Cops and reporters have a lot in common. Both are students of human folly. They have an osmotic-parasitic relationship. And so I suppose it’s only natural that they should fall into lockstep over crime.

Over the past few years, I’ve discovered that there is crime pure and simple (gangland crime, killing by gun-crazed students or anti-abortionists, Mafia hit squads), and “terrorist crime”, for which the guilty parties must qualify by being politically angry, adherents – directly inspired or otherwise – to a religious deviation and usually evil, messianic, sadistic, sick, medieval members of a “death cult”. The latter, needless to say, includes “homegrown radicals” who slaughter people of any religion because of the West’s adventures in the Middle East.
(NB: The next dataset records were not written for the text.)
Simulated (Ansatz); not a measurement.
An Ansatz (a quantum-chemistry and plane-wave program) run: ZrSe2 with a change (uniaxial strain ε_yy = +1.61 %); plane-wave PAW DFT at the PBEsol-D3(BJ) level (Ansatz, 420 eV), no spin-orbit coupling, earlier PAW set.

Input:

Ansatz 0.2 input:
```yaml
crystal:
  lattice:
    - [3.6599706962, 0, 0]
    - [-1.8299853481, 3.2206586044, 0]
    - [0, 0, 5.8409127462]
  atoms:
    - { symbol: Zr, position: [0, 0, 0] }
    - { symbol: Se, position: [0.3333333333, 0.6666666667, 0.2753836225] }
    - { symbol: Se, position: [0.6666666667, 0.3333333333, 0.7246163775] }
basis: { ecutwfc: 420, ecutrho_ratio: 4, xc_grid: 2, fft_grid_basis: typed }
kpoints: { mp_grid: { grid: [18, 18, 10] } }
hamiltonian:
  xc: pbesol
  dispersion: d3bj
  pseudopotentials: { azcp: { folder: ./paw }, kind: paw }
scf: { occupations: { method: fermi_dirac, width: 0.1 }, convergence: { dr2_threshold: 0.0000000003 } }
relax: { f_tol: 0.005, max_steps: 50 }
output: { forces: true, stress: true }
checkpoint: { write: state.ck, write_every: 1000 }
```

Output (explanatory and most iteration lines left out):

In reality, this means that “ordinary” crime – the mass killing of Westerners by Westerners for money, greed, personal revenge or a drug-related desire to kill fellow humans – is treated as somehow normal. But “terrorist” crime almost always indicates that Muslims are held responsible. In other words, criminals are our chaps, while terrorists are dark-skinned Muslims who hate our values, want to chop off our heads and are obviously crazy.

We saw the wobbly nature of this nonsense immediately after the killing of 14 innocent Americans in California. At first, the US cops said they did not know if this was a “terrorist-related” (sic) crime. They called it a mass shooting. We were told on several channels that the murders were the result of a dispute – the gunman had supposedly been angered by insults from one of the 14 victims. But then he turned out to have a Muslim name and, along with his wife, kept a whole armoury at home and had apparently pledged “allegiance” to Isis. The mass shooting then became “an act of terror”. To further confuse this new definition, however, the cops said that they did not believe the couple had any direct contact with Isis, despite the group’s claim of responsibility. Then it turned out that the couple had been “radicalised” – something the Mafia don’t undergo – years before the slaughter.

In the London tube station stabbing a week ago, the semantics became equally confused. At first, the police were “investigating a stabbing” at Leytonstone; but after a videotape soundtrack recorded a man shouting: “This is for Syria”, and a civilian shouting back: “You ain’t no Muslim, bruv” – the cops declared it “a terrorist incident”. Dave Cameron made much of the “You ain’t no Muslim, bruv” quote. A man has since been charged with attempted murder.

Yet all this is a bit odd. Back in the 1980s, when the British Army and the IRA were fighting to the death in Northern Ireland, the UK government was desperate to label the IRA as criminals, vicious criminals, desperate criminals, even terrorist criminals, but above all common criminals who must be made amenable to the law and sentenced to many years in prison, whatever the reason for their violent campaign. Then the IRA decided they wanted to be called “political prisoners” – the polite version of “terrorists” – because they wanted their murders, robberies and intimidation to be seen as “political crimes” outside the herd of mafiosi, contract killers, rapists and sadists that inhabit all societies, including that of Northern Ireland.

So enthusiastic were the IRA to claim “political” status that they went on hunger strike. Ten died under Mrs Thatcher’s cold gaze. But then the UK government gave way on almost all the IRA’s demands. IRA inmates became “politicals” and emerged from captivity when “peace” was declared – while the common-or-garden crooks and murderers of Northern Ireland remained at Her Majesty’s pleasure.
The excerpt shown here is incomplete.